Accountability is my key!

The past few months have been a bit bobby, up and down and up and down weight wise. I haven't seemed to be able to re-grasp the wagon as firmly as I have in the past. I've been fobbing it off with every excuse under the sun. "Oh but I gave up smoking" or "Sure I'm training for a marathon". Now while I am not discrediting any of these, I think the time has come to draw a line in the sand and move beyond these crutches as excuses for what is going on.

After the wedding and honeymoon this Summer I hit 14 stone which scared me a little. Not because I felt I was slipping back towards 19st John but more so because I couldn't believe I let myself put back on 2st. Looking back over my weigh-ins from the last ten weeks, I have been playing around with the same bloody pound. It's so unbelievable disheartening to put in a good week and then be down half a pound. Likewise, there have been plenty of weeks I have been bonkers (nights out, 3 course restaurant meals etc) and its only shown as half a pound up.


The weeks you expect to be up and are up (but not as much as you had thought) are actually harder to recover from as you lull yourself into a false sense of 'I really should be giving myself a kick up the arse but seen as the damage wasn't too bad, it's grand'. It can be really hard to stay motivated week on week when you aren't seeing any results however the one thing that I do know is how important it is to weigh-in each week. 

For me, Accountability is key! Not to anyone else, just myself.

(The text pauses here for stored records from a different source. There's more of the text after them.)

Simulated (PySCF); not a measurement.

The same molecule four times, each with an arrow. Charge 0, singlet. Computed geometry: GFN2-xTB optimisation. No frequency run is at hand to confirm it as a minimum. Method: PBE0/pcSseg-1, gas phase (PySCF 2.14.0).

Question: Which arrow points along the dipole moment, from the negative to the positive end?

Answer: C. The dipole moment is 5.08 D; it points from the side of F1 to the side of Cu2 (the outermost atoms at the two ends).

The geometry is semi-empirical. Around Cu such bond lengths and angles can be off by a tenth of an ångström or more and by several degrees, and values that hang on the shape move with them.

I wasn't go to go to Weigh In this week. I just felt like I had had a bad weekend and I fell into the "if I just had another week I'd really go for it and then I'd be down next Tuesday" trap. Something made me go, I think I knew deep down that if I didn't that I'd fall (and fall hard) as I'm on holidays from work this week so the usual schedule would be out the window.

Going back to my old mantra: If you change nothing, nothing will change. Clearly what I've been doing for the past 3 months has been enough to sustain - I've been exercising & running loads but I've also stopped tracking. I'm at a 13st 9lb block I can't seem to jump. I do think a lot of what is going on with me is mind over matter and for that reason I've set myself a mini-challenge, a goal inbetween goals. I have 8 weigh-ins until Christmas and I will be 13st.

If I'm going to put in the time to train for the Tralee Marathon (in March), I am going to put myself in the best possible position I can. What is the point training for the next 20 weeks weighing 20lbs heavier than I was the last time I ran a marathon. Surely its counterintuitive. My mini-goal is 13st by Christmas. I'll figure out the rest of it after that :)







Comments

  1. Go you John, you keep proving that once you put your mind to it, you'll achieve it :)
    Accountability is key! Not to anyone else, just myself... This is so true for me at the moment!!
    I keep going to weekly weigh in's but i'm making no progress and its all because my brain has turned to lazy-mush and I've allowed it too!!